Sunday, May 23, 2010

That's one small climb for Paul and one giant leap for seven year old kind.

I finish repairing my mountain bike  in the cool mountain air among the tall pines in our campground.  I don my biking sandals and helmet and am off to ride up to Pioneer pass,  just under a mile away.  A mere trifle I believe.  At the first bend I am into the granny gear and aside from a short flat spot,  that is where I will stay.   I am climbing a 7% grade and wondering how far it is to the cattle guard.   I am starting to perspire.  I am also starting to suck in the mountain air with an unabated thirst.  There are people shooting up ahead and as I approach I see they are shooting into the hill to the east of the creek.  Around another corner I see a steep hill.  Yes,  I am at 7% and am looking at noticeably steeper road.   As I attack the hill I am struggling to push the granny gear which is mountain gearing.  It is 15% and it holds it the rest of the way to the top.  Just under a mile indeed,  but what a mile.  I stand to give my legs some relief and my back tire starts to spin out on the dirt so it is back into the saddle again.  Soon after I am recovering my breath and viewing Mt. Lemmon far away to the south,  I can just make out Pusch Ridge  (spelling?) on the end of it.  Not wanting to leave my kids with the good folks that were camping with us for too long I am soon bombing down the road,  wary of sliding and going down.

At the parking lot some of our friends are taking off.  My older son asks me what I did and when I tell him he asks if he can do it.  I tell him no way, it's way to steep but he is undaunted.  The lady who used to hold the jump rope for the kids on the playground when he was in kindergarten tells me not to understimate him as She reminds me of the time he about made her arm fall off and all the other kids give up waiting for the jump rope as he did 200 consecutive turns until they had to kick him off to let some other kids on.  I am persuaded.

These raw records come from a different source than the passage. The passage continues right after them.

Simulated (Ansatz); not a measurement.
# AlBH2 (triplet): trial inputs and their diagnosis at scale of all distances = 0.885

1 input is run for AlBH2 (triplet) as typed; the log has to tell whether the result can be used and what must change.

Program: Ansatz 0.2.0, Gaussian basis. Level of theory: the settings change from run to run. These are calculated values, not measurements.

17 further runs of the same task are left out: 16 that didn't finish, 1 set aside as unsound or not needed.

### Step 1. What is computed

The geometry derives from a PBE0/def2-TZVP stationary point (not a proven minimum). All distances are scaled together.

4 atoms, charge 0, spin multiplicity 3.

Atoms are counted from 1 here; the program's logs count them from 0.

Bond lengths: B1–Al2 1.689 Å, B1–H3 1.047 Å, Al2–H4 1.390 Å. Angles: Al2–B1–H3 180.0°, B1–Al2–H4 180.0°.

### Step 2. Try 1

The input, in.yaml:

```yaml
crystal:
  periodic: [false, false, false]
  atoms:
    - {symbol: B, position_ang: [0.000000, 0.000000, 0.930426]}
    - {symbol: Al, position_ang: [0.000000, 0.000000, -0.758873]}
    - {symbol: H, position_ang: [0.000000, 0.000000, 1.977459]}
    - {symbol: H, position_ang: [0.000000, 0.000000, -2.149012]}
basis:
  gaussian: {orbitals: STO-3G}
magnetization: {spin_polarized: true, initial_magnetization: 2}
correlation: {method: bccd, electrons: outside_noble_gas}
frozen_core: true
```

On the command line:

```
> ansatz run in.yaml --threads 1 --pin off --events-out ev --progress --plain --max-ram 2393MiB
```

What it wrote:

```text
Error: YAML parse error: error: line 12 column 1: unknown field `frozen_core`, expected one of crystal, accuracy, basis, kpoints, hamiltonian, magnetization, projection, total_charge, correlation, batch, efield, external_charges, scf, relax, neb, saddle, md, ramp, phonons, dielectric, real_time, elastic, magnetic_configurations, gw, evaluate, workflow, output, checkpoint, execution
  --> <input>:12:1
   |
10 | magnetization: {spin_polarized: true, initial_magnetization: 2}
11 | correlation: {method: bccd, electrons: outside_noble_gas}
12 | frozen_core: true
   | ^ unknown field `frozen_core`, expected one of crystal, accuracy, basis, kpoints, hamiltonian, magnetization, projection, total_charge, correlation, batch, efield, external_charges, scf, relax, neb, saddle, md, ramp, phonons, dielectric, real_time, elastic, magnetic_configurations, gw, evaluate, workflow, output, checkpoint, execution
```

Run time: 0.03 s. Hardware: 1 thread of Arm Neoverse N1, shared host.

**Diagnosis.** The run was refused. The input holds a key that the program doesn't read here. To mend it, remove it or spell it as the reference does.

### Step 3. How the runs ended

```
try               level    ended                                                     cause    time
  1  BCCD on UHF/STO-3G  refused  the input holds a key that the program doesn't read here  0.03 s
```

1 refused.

I am eager to see at what point he turns around.  We ride the first part of the hill and he needs to walk a short steep spot at the beginning but he is back on and keeping up with me.   We cruise across the flat spot and are soon into the 7% section and he is doing it!  On he rides.   He takes a short break at one point but then is at it again,  pumping his legs,  standing and dancing on the pedals he works his way up the hill.  I haven't seen him like this since a 5k we ran a few years back.  He is determined.  At the bottom of the steep section he takes a short break.

We attack the hill.  Together pushing up the hill,  he stands for a bit but his tires too are slipping despite his lighter weight.  On we press.   He stops for a moment in the 15% section but I push him to help him start and he is off!  After a lung busting final effort we are on top and staring across the purple mountain majesty.  We turn to go back and he pauses a moment but soon is working his way slowly down the road.  We are heading back to camp at what I think is a slow rate but soon that definition will be changed.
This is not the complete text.